A company that claims to cut 90% of the costs of companies' online media has just raised £3.7m in a second funding round.
Startup Amplience, a Rich Adaptive Media Platform (RAMP), has seen a successful past 12 months, counting new customers in Mamas & Papas, New Look, Morrisons, Tesco, DFS and House of Fraser, all of which are running its platform.
The company cuts down on the overheads such companies are charged by media firms to create and manage their websites by putting all the software needed to run it on the cloud, paid for on a subscription-basis.
CEO James Brooke explains it was not until the growth of broadband in 2008 that the technology was available to make his startup idea a reality.
He says: "You used to need agencies to build your content and every time you wanted to optimize them you had to pay a substantial amount of money and it always took a long time. It was £50,000 and upwards for flash content and bespoke design.
"That's really where we saw a great opportunity to give companies the tools that they needed to really start to engage the audiences they were trying to address."
Amplience's software proved popular and the firm gained customers in Shell, & Spencer, Waitrose, and Halfords.
The RAMP technology allows companies to create stylish and attractive websites for consumers, with zoom and rotate functions for pictures and sales campaigns.
Brooke's company also enables companies to create content which then operates to the same high standards on tablets, mobiles and even smart TVs.
"Brands are able to reach consumers directly this way and it creates a very sophisticated and strong relationship to manage more and more devices all the time," Brooke says.

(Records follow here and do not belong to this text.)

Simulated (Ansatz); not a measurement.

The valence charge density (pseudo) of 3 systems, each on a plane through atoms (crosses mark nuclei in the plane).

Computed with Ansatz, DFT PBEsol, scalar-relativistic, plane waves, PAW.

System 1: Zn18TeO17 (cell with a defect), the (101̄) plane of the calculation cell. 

"It doesn't matter what medium it is viewed on because the technology ensures you get rich and responsive rendering on any platform.
"We democratise the process. Companies suddenly feel they're back in control of a process that has been obscured in jargon and complex terms."
He believes the advantages of cloud are manifold, particularly its potential for scalability, and claims that despite being a multi-tenanted environment - Amplience can support thousands of users at a time - latency is not an issue.
He adds: "Increasingly all the retailers integral applications are migrating into the cloud so it makes sense to base our software there too. It also means you can trial new capabilities in new channels at a much lower cost.
"We use cloud-based systems for everything we do. Before, we'd have to go through a lengthy and expensive process to build a business case but now we can do the whole thing in an afternoon on the cloud."
One of the things Amplience might soon be trialing on the cloud could be a CRM system. While the firm currently is "just an interface into a retailer's system", Brooke wants it to start including CRM as part of its services.
"We think we can integrate CRM into our own platform," he confirms. "Hopefully we can do it in a much more engaging way.
"The website must be about you the individual, not just generic. Retailers need to be able to communicate with you in a one-to-oneway.
"Retailers didn't care about CRM until they had a database telling them things like what their customers purchased, all of a sudden it's their best asset."
One of the ways Brooke is looking to do this is by enabling brands to copy over the content they create using Amplience software into their social media channels.
"Increasingly it's all about funneling those channels into one channel in the right way," he says.
For now, Amplience is hoping to expand into the US, and has a team out there as it concentrates funding across the pond.
"We're investing heavily in getting the operation up and running," Brooke adds.